Question 1
Assume benchmarks show that 12.5% of the instructions executed by a specific MIPS program use an arithmetic immediate. Also, 14% of these need 16 bits, 10% need 15 bits, and 7% need 14 bits. The SPARC processor has only a 13-bit immediate for its register/immediate instruciton format. Assuming clock speed and CPI were the same, what is the expected slowdown of the SPARC due to the smaller immediate value?
Question 2
You are considering adding a multiply-add instruction:
MAD $rd, $ra, $rb ; $rd = $rd + $ra*$rb
If multiplies make up 10% of the instructions executed a particular program, and 5% of the total instructions are adds with an accompanying multiply that could be fused into a single instance of the new instruction, what is the expected speedup?
Question 3
Consider this sequence of MIPS instructions
LW $r1, #0($r4) ADD $r1, $r1, $r2 SUBI $r3, $r1, #1 BNEZ $r3, target ADDI $r1, $r1, #-1 target: SW $r1, #0($r4)
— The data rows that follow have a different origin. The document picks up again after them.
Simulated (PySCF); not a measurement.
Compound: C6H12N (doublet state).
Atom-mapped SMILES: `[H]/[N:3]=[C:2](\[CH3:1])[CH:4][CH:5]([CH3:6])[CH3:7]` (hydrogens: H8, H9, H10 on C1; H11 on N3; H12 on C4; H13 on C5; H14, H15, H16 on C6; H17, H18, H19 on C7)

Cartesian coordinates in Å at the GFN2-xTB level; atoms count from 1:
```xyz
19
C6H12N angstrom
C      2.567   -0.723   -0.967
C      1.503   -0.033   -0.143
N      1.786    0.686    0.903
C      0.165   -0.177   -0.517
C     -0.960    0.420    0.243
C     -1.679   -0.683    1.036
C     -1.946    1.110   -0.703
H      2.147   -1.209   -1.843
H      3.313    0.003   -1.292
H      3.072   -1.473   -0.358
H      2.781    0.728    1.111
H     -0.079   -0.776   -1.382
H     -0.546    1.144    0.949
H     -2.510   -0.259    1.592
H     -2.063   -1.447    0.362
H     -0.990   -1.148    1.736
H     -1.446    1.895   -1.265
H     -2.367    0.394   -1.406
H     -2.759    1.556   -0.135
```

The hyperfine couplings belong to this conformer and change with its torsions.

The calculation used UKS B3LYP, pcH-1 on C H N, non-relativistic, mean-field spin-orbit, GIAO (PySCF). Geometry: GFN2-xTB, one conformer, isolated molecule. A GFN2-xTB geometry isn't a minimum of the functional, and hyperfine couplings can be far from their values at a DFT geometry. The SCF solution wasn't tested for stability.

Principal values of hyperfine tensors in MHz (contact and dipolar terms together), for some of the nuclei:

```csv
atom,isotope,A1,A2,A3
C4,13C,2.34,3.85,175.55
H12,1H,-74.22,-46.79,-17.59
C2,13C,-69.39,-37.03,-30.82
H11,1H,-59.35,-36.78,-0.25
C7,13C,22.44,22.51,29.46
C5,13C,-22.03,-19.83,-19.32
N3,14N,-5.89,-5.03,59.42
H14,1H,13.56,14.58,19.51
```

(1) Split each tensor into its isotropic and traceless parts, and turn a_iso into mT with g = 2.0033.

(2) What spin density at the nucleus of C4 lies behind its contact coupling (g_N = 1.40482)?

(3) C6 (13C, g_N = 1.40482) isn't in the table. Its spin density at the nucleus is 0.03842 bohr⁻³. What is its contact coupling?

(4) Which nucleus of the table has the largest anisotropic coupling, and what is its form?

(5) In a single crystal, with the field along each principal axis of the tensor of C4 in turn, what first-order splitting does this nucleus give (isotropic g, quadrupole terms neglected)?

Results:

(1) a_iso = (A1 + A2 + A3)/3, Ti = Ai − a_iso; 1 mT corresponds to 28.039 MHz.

Assuming the standard 5-stage MIPS pipeline with zero check in the ID stage, show a pipeline timing diagram for the case when there is a branch, and for the case when there is not. Draw an arrow between stages for any forwarded result, and circle the stage when the branch target and direction are known.
Question 4
You are considering adding a new "branch on not equal" immediate instruction that could replace the subtract and BNEZ. So
SUBI $r3, $r1, #1 BNEZ $r3, target
becomes
BNEQI $r1, #1, target
Assuming the branch resolution could only be determined in the EX stage, show new pipeline timing diagrams for the sequence in Question 3 with the SUBI/BNEZ replaced with the new instruction.
Question 5
This new instruction uses one register and two immediates. To support it, you'd need a new instruction format:
opcode (6b) | Rs (5b) | Immediate (?) | Offset (?) |
To figure out how to allocate the remaining 21 bits between immediate and offset, you could instrument a program to know the percentage of instructions that are BNEQI (call that B), and the percentage of immediate and offset values in the new BNEQI that need n bits. From these measurements, you get a series of percentages, so I1 is the percentage needing 1 bit, I2 is the percentage needing 2 bits, etc. You could also find the distribution of offsets, so O1 is the percentage needing 1 bit, O2 is the percentage needing 2 bits, etc. Give the equation for the expected speedup for any given choice of bit allocation, assuming you can fall back to SUBI/BNEZ if either the immediate or offset is too big.